Government Commitments

Government Commitments to Truth and Reconciliation

NDP government allows Manitoba Hydro to deal directly with Indigenous nations again

October 31, 2023

Premier Wab Kinew’s cabinet rescinds PC restriction on Crown corporation’s negotiations

A closeup of a blue sign outside a building with a logo reading "Manitoba Hydro."
Manitoba Hydro is now permitted to speak to Indigenous governments again. (Trevor Brine/CBC)

CBC Indigenous: Manitoba’s NDP government is once again allowing Manitoba Hydro to deal directly with Indigenous nations.

Premier Wab Kinew said Tuesday his cabinet has rescinded a Progressive Conservative order that prevented the Crown corporation from engaging in talks with First Nations, Métis and Inuit governments.

“This is a significant message to the corporation that they need to dramatically improve the way they engage with Indigenous nations across Manitoba,” Kinew told an assembly of the Keewatin Tribal Council at Winnipeg’s Wyndham Garden Hotel.

The premier called it “a first step among many” his government will take to improve Manitoba Hydro.

Former premier Brian Pallister put the order in place after his government nixed a financial settlement between Manitoba Hydro and the Manitoba Métis Federation in 2018. 

Kinew said Pallister blamed the deal for a mass resignation of Manitoba Hydro’s board.

“This order was one of the steps he put in place to try to legitimize the excuse-making that he was doing at the time,” Kinew said of Pallister. “What it also means is not only the MMF, but many First Nations were prevented from going to Hydro and getting legitimate issues dealt with.”

The Métis Federation and Hydro eventually reconciled during the final months of former premier Heather Stefanson’s PC government.

In August, the MMF and Hydro signed a 50-year, $120-million deal intended to address the effects of hydroelectric developments on Métis people throughout the province, and define how the two organizations can work together on future Hydro projects.

Nonetheless, federation president David Chartrand said he was pleased to see the Kinew government end the restriction on Manitoba Hydro’s ability to speak to Indigenous governments.

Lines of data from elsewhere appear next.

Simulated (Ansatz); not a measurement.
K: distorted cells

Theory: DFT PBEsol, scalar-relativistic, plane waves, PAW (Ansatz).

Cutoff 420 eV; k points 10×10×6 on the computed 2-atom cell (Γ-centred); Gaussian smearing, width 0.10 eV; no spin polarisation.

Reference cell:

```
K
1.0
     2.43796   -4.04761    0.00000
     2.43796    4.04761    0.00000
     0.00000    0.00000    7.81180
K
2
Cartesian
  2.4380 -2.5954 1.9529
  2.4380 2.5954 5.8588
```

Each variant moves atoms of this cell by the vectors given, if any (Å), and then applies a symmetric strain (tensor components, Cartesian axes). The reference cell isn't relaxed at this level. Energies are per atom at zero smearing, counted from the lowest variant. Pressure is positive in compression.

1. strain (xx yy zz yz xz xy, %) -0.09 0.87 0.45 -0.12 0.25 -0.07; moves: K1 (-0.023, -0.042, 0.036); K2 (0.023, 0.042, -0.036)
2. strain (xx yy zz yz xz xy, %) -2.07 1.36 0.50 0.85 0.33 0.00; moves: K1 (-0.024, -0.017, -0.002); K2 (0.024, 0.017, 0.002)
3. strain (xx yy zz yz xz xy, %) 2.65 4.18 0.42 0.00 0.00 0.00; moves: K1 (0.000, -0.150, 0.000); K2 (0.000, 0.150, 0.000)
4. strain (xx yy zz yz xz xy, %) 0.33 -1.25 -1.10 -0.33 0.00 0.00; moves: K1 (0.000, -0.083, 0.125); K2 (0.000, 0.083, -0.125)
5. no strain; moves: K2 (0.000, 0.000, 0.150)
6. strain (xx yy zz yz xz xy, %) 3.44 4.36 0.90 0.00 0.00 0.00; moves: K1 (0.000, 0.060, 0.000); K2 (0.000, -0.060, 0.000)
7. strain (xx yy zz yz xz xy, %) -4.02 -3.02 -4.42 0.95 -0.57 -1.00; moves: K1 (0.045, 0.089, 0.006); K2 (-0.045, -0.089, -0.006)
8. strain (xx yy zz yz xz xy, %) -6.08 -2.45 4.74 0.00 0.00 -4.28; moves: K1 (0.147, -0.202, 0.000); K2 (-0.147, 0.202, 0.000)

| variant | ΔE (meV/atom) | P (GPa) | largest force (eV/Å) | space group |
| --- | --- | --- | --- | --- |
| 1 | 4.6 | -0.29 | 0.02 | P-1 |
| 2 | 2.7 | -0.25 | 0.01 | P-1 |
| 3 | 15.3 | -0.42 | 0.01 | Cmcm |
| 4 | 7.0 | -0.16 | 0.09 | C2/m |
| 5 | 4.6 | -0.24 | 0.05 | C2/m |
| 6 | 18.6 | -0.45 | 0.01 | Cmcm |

The policy and order put in place under Pallister were “nothing more than vengeful attempts to deflect attention and feed mistruths to Manitobans about the Hydro board’s mass resignation, while blaming the MMF,” Chartrand said in a statement.

He described the order as “an openly discriminatory policy that was set up to divide Manitobans and pit us against each other.”

Manitoba Hydro spokesperson Bruce Owen said in a statement the Crown corporation is pleased to work toward reconciliation.